Also formed in the shank 31 are a pair of radial bores 39 and 39a which extend from opposite sides of the shank 31. Respectively slidably received in the bores 39 and 39a are two cylindrical actuator pins 40 and 41, each having a generally frustoconical nose portion 42 which projects radially outwardly from the shank 31 for engagement with the associated one of the pawls 24 and 25. Each pin 40 and 41 has an axial bore 43 formed in the end thereof opposite the nose 42 and receives a helical compression spring 44 for resiliently urging the pin radially outwardly against the associated pawl. It will be appreciated that, as the reversing knob 30 is rotated about the axis of the shank 31, the actuator pins 40 and 41 cam the pawls 24 and 25 between their forward and reverse conditions, all in a known manner.
The reversing knob 30 also has an enlarged-diameter head 50, which includes a substantially circular disc 51 arranged coaxially with the shank 31 and having a lower hub portion 52 depending therefrom and provided with four substantially equiangularly spaced-apart and radially outwardly extending stiffening arms 53. Also projecting upwardly from the disc 51 is a substantially cylindrical turret 54 provided with radially outwardly extending wings 55 at diametrically spaced-apart locations thereof. An axial bore 56 is formed through the head 50 having a plurality of counterbores arranged so as to matingly receive the reduced diameter end 35 and the flange 34 of the shank 31. An indicium 58 may be formed on the upper surface of the disc 51 to indicate whether the reversing knob 30 is in its forward or reverse position.
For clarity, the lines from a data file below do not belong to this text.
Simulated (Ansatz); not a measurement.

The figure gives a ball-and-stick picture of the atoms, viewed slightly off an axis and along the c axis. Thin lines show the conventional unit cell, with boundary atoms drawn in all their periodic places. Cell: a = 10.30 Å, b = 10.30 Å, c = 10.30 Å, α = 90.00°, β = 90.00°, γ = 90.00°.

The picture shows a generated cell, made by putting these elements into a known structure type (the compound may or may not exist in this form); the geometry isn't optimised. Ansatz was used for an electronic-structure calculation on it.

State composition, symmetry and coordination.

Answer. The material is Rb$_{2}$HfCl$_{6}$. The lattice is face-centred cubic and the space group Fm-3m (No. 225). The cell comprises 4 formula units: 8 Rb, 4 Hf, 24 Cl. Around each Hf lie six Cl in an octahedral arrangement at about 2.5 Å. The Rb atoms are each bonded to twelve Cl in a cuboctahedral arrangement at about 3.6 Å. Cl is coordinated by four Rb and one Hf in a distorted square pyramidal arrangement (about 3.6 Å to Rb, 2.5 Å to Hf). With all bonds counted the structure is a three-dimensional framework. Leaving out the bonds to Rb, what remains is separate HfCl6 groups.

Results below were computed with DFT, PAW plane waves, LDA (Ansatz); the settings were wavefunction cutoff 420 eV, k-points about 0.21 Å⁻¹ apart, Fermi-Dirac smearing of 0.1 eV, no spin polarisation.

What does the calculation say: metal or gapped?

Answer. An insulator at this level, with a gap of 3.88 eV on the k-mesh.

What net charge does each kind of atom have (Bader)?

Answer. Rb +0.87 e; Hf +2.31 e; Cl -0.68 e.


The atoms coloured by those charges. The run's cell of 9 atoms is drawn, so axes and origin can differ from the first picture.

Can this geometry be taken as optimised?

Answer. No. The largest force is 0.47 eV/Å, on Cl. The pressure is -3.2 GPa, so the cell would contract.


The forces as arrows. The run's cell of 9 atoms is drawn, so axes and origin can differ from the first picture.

It is a significant aspect of the invention that the head 50 is formed of a plastic material and is insert molded around the reduced diameter end 35 of the shank 31. In this regard, it will be appreciated that the ribs 36 serve to effectively prevent any relative rotational movement between the head 50 and the shank 31. Thus, there is provided a firm and rigid integral coupling between the head 50 and the shank 31.
As can be seen from the drawings, the head 50 has an outer diameter which is substantially greater than that of the shank 31, and preferably two to three times the diameter of the shank 31. Also, the wings 55 have a substantial height, so as to facilitate easy manual grasping and manipulation of the head 50 by a user to facilitate movement of the reversing knob 30 between its forward and reverse positions. It is also a significant aspect of the invention that the head 50 is formed of a material which has a density substantially less than that of the shank 31. In particular, the density of the head 50 is in the range of from about 1/5 to about 1/10 that of the shank 31.
In the preferred embodiment, the shank is formed by "metal injection molding." In that technique powdered metal is mixed with plastic and the mixture is injection molded and, after molding, the plastic part removed, either by solvent extraction or thermal breakdown upon heating the part to a predetermined temperature. However, the resulting shank 31 may retain about 5% porosity. Then, the shank 31 is insert molded in the plastic head 50, which may be formed of a suitable nylon material, such as that sold by E.I. Du Pont de Nemours and Company under the designation Nylon ST-801. The shank may have a density in the range of from about 7.4 grams per cubic centimeter to about 7.8 grams per cubic centimeter, while the head 50 has a density in the range of from about 0.9 grams per cubic centimeter to about 1.4 grams per cubic centimeter. In a constructional model of the invention, the head 50 has a density of 1.08 grams per cubic centimeter and the shank 31 has a density of 7.4 grams per cubic centimeter, so that the ratio of shank density to head density is approximately 6.5 to 1.
There results a reversing knob 30 which has a total mass of about 9 grams, as compared with a prior art all-metal reversing knob of substantially the same size and shape, which had a mass of about 22 grams. This substantially reduced mass and density of the reversing knob 30, and particularly of the head 50, results in a reversing knob of sufficiently low inertia to effectively prevent self-reversing or self-locking.
From the foregoing, it can be seen that there has been provided an improved ratchet head and, in particular, an improved reversing knob therefor, which is of simple and economical construction, while being characterized by low mass and inertia so as effectively to prevent self-reversing and self-locking, particularly in power driven applications.
Scolaro, Martin S., Ghode, Anil P.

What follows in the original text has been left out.